A coworker is trying to load a 1Gb text data file into a numpy array using numpy.loadtxt, but he says it is using up all of his machine's 6Gb of RAM. Is there a more efficient way to read such text data files? -- Russell
On 10 Aug 2011, at 19:22, Russell E. Owen wrote:
A coworker is trying to load a 1Gb text data file into a numpy array using numpy.loadtxt, but he says it is using up all of his machine's 6Gb of RAM. Is there a more efficient way to read such text data files?
The npyio routines (loadtxt as well as genfromtxt) first read in the entire data as lists, which creates of course significant overhead, but is not easy to circumvent, since numpy arrays are immutable - so you have to first store the numbers in some kind of mutable object. One could write a custom parser that tries to be somewhat more efficient, e.g. first reading in sub-arrays from a smaller buffer. Concatenating those sub-arrays would still require about twice the memory of the final array. I don't know if using the array.array type (which is mutable) is much more efficient than a list... To really avoid any excess memory usage you'd have to know the total data size in advance - either by reading in the file in a first pass to count the rows, or explicitly specifying it to a custom reader. Basically, assuming a completely regular file without missing values etc., you could then read in the data like X = np.zeros((n_lines, n_columns), dtype=float) delimiter = ' ' for n, line in enumerate(file(fname, 'r')): X[n] = np.array(line.split(delimiter), dtype=float) (adjust delimiter and dtype as needed...) HTH, Derek
There was also some work on a semi-mutable array type that allowed appending along one axis, then 'freezing' to yield a normal numpy array (unfortunately I'm not sure how to find it in the mailing list archives). One could write such a setup by hand, using mmap() or realloc(), but I'd be inclined to simply write a filter that converted the text file to some sort of binary file on the fly, value by value. Then the file can be loaded in or mmap()ed. A 1 Gb text file is a miserable object anyway, so it might be desirable to convert to (say) HDF5 and then throw away the text file. Anne On 10 August 2011 15:43, Derek Homeier <derek@astro.physik.uni-goettingen.de> wrote:
On 10 Aug 2011, at 19:22, Russell E. Owen wrote:
A coworker is trying to load a 1Gb text data file into a numpy array using numpy.loadtxt, but he says it is using up all of his machine's 6Gb of RAM. Is there a more efficient way to read such text data files?

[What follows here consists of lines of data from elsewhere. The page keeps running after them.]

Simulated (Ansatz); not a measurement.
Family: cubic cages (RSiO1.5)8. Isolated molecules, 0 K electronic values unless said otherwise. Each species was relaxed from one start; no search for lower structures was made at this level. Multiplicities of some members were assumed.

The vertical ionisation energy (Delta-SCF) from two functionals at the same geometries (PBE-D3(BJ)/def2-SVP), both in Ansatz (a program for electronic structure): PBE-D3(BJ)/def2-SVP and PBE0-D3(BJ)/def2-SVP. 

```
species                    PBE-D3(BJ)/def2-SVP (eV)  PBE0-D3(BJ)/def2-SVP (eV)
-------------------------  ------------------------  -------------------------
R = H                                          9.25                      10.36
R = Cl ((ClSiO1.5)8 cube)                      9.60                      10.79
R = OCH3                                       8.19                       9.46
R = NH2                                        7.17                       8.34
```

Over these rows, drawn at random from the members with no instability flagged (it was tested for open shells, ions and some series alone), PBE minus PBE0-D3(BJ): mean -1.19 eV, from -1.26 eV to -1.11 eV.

The npyio routines (loadtxt as well as genfromtxt) first read in the entire data as lists, which creates of course significant overhead, but is not easy to circumvent, since numpy arrays are immutable - so you have to first store the numbers in some kind of mutable object. One could write a custom parser that tries to be somewhat more efficient, e.g. first reading in sub-arrays from a smaller buffer. Concatenating those sub-arrays would still require about twice the memory of the final array. I don't know if using the array.array type (which is mutable) is much more efficient than a list... To really avoid any excess memory usage you'd have to know the total data size in advance - either by reading in the file in a first pass to count the rows, or explicitly specifying it to a custom reader. Basically, assuming a completely regular file without missing values etc., you could then read in the data like
X = np.zeros((n_lines, n_columns), dtype=float) delimiter = ' ' for n, line in enumerate(file(fname, 'r')): X[n] = np.array(line.split(delimiter), dtype=float)
(adjust delimiter and dtype as needed...)
HTH, Derek
_______________________________________________ NumPy-Discussion mailing list NumPy-Discussion@scipy.org http://mail.scipy.org/mailman/listinfo/numpy-discussion
On 10 Aug 2011, at 22:03, Gael Varoquaux wrote:
On Wed, Aug 10, 2011 at 04:01:37PM -0400, Anne Archibald wrote:
A 1 Gb text file is a miserable object anyway, so it might be desirable to convert to (say) HDF5 and then throw away the text file.
+1
There might be concerns about ensuring data accessibility agains throwing the text file away, but converting to HDF5 would be an elegant for reading in without the memory issues, too (I must confess though, I've regularly read ~ 1GB ASCII files into memory - with decent virtual memory management it did not turn out too bad...) Cheers, Derek
On 10. aug. 2011, at 21.03, Gael Varoquaux wrote:
On Wed, Aug 10, 2011 at 04:01:37PM -0400, Anne Archibald wrote:
A 1 Gb text file is a miserable object anyway, so it might be desirable to convert to (say) HDF5 and then throw away the text file.
+1
G
+1 and a very warm recommendation of h5py. Paul
In article <CANm_+Zqmsgo8Q+Oz_0RCya-hJv4Q7PqynDb=LzrgvbTxGY3MWQ@mail.gmail.com>, Anne Archibald <aarchiba@physics.mcgill.ca> wrote:
There was also some work on a semi-mutable array type that allowed appending along one axis, then 'freezing' to yield a normal numpy array (unfortunately I'm not sure how to find it in the mailing list archives). One could write such a setup by hand, using mmap() or realloc(), but I'd be inclined to simply write a filter that converted the text file to some sort of binary file on the fly, value by value. Then the file can be loaded in or mmap()ed. A 1 Gb text file is a miserable object anyway, so it might be desirable to convert to (say) HDF5 and then throw away the text file.
Thank you and the others for your help. It seems a shame that loadtxt has no argument for predicted length, which would allow preallocation and less appending/copying data. And yes...reading the whole file first to figure out how many elements it has seems sensible to me -- at least as a switchable behavior, and preferably the default. 1Gb isn't that large in modern systems, but loadtxt is filing up all 6Gb of RAM reading it! I'll suggest the HDF5 solution to my colleague. Meanwhile I think he's hacked around the problem by reading the file through once to figure out the array length, allocating that, and reading the data in with a Python loop. Sounds slow, but it's working. -- Russell
On 11.08.2011, at 8:50PM, Russell E. Owen wrote:
It seems a shame that loadtxt has no argument for predicted length, which would allow preallocation and less appending/copying data.
And yes...reading the whole file first to figure out how many elements it has seems sensible to me -- at least as a switchable behavior, and preferably the default. 1Gb isn't that large in modern systems, but loadtxt is filing up all 6Gb of RAM reading it!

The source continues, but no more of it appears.